The Reliance-BP deal marks a turning point in India’s hunt for energy at home.india Updated: Feb 22, 2011 21:24 IST
Reliance Industries has managed to get Big Oil back into India. BP’s purchase of a 30% stake in 23 of Reliance’s oil and gas fields for $7.2 billion (around R32,400 crore) makes it a big deal for corporate India. Throw in a venture for sourcing and marketing natural gas in India and the $20-odd billion (around R90,400 crore) foreign investment is nearly twice as large as the next biggest deal: the $11.08 billion (around R49,970 crore) purchase of Hutchison’s stake in India’s third largest telecom service provider in 2007.
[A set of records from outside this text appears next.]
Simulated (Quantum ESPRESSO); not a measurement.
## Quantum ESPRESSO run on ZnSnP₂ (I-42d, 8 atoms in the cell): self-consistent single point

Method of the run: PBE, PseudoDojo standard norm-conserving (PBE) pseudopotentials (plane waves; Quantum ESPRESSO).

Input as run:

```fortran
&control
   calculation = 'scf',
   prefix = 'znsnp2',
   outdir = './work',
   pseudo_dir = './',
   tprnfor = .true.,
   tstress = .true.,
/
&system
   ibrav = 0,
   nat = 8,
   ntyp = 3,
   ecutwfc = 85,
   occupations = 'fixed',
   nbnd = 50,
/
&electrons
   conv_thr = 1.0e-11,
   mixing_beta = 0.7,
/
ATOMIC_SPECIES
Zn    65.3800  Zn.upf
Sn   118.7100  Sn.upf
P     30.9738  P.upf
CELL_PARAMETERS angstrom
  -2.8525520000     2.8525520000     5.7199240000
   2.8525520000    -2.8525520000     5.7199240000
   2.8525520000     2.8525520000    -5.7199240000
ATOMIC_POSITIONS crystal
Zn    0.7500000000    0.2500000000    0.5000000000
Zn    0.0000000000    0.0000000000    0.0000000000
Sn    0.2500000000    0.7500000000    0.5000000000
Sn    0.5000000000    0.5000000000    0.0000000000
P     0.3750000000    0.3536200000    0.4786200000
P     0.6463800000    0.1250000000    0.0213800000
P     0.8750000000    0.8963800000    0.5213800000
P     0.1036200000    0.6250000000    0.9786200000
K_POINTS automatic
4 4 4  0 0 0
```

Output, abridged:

BP has timed its entry after India sorted out issues over who owns the gas found after exploration, whom it can be sold to and at what price. For Reliance Industries boss Mukesh Ambani, the struggle to pump more gas out of the ground should ease off with BP’s deep-water prospecting technology. In any case, the deal provides a more realistic assessment of the value of Ambani’s concessions, which turns out to be less than what the stock market had priced in. There is another, broader, story beyond the corporate merger. Big Oil has resolutely stayed out of India since Esso, Burmah-Shell and Caltex, were nationalised after the 1973 oil shock. The pressing need then (apart from controlling fuel prices) was to build India’s refining capacity. Both were achieved: India is among the world’s largest refiners of oil, and fuel prices are still subsidised by the government.
The enormous refining capacity cloaks our measly crude output. Efforts to get international oil majors to prospect in India have till now been stonewalled. The only major player is the mid-sized British company, Cairn Energy, which, incidentally, is selling its Indian assets. BP’s entry changes all that. For one, it signals old memories may have faded. Two, the string of finds in the Bay of Bengal and off the Gujarat coast may now be significant enough to bestir the Exxons, Shells and Chevrons. By BP’s estimates, India’s energy consumption has tripled in the last 20 years and is set to double in another 20. This isn’t a market Big Oil can afford to ignore.